Then a few months ago, Esteban was watching the Tivo when I crawled into bed and then squealed as something cold and hard touched my bare skin. I looked down and he had propped a chilled 2-Liter bottle of seltzer between us.

‘Uh’.’ I said, about to seriously object.

‘Yeah, I have a problem,’ he said, clutching his water bottle closer to his side.

Except that it’s not. It’s not even bad for him. It’s just water with bubbles in it. The only thing I can think of that is wrong with this addiction is the possibility that all of those plastic bottles are bad for the environment.

Esteban wears baggy jeans. I hate how they look, and always want him to buy normal fitted jeans. He prefers the ‘loose cut’ kind of pants because they are more comfortable. But these’ these were now ridiculously baggy. Like clown pants. He could hide things in there, perhaps engaging in a very profitable career at watermelon thievery.

I asked him if he was losing weight but he pshawed my question. Or maybe that was just the sound of another seltzer bottle being opened. Later, Mo asked him the same question but he shrugged.

‘We need to buy you some new pants!’ I said, knowing full well that Esteban loathes shopping for clothes and would much rather send me to buy him pants and then try them on at home and declare them unworthy, leaving them in a heap on the floor of the bedroom for me to reassemble and return back to the store.

Hence the reason he hasn’t had any new pants in a very very long time.

‘Why do I need new pants? Why do I even need pants?’ Esteban’s motto: the best defense is to question societies most inherent dogmas.

‘You need new pants because the crotch on the ones you are wearing is currently swinging down around your knees.’

Normally, when faced with a comment filled with such potential for double-entendre (or even single bald-faced entendre), Esteban will always devolve to the lowest common denominator. I fully expected him to retort ‘Yeah, my pipe finally has enough room.’ Or ‘Oooh, you give me half a stick when you talk dirty.’ Or the perennial favorite ‘Why don’t you get down on your knees and take a closer look?’

Esteban looked down at his belt, which he had tightened to the fifth hole and then his pants, the cuffs of which were dragging on the ground.

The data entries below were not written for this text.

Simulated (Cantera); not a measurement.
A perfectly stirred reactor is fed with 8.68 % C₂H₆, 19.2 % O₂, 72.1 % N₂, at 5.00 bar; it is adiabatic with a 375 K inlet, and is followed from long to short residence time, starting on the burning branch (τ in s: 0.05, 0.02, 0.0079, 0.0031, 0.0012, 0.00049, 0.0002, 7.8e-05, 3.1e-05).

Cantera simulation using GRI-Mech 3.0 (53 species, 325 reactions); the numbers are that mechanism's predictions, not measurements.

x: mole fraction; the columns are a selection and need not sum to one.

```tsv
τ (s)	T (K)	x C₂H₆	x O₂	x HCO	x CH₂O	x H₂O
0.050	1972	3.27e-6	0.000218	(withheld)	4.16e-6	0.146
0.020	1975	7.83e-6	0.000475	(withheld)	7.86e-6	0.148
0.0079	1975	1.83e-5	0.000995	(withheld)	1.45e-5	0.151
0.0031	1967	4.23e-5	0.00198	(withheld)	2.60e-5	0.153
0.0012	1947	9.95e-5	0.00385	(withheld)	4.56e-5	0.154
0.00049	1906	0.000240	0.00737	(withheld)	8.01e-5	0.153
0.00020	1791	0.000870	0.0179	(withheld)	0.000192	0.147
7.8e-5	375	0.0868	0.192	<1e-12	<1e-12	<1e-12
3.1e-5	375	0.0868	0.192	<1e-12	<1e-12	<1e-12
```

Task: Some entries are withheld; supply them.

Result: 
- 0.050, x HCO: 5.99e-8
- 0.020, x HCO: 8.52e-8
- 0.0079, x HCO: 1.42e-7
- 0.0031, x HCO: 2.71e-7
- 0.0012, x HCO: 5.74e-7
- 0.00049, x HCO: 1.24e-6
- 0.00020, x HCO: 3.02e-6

‘Yeah, ok, these are almost a dress. Fine,’ he conceded, and then wandered off into the dining room, dragging the ass of his pants behind him.


Today at lunch, I went back to the park by the river to eat my cheese, lettuce and tomato on whole grain hippy bread. It is very sunny and lovely today but also sort of nippy, hovering in the low 50’s, but just fine if you’re in a car with only the sunroof open.

No pelicans today, but after I was sitting there eating my lunch, listening to a CD and staring at the waves on the river, I noticed that the other car in the park was occupied by two people having sex. Which was, you know, interesting. Not as cool as, say, pelicans, but very cool, because you just know that they were on their lunch hour and it was probably an illicit tryst and one or both of them were cheating on their significant others. And he’s her husband’s twin brother and really the father of the baby growing inside her, and he just found out that his wife is a post-operative transsexual crack addict. Or at least that’s the story I’ve invented in my head.

I must make a note to go to that park more often. I can’t wait to see what happens next time.


A few years ago, I found a bill that had been marked with a Where’s George? stamp on it, so I registered it on the site and realized that the Where’s George thing is kind of a silly little cool thing. Since then, I’ve gotten about five or six more of the bills, some with actual custom stamps, some with colorful handprinted messages, some with just the website address scrawled in the margin, and I dutifully log them as I get them.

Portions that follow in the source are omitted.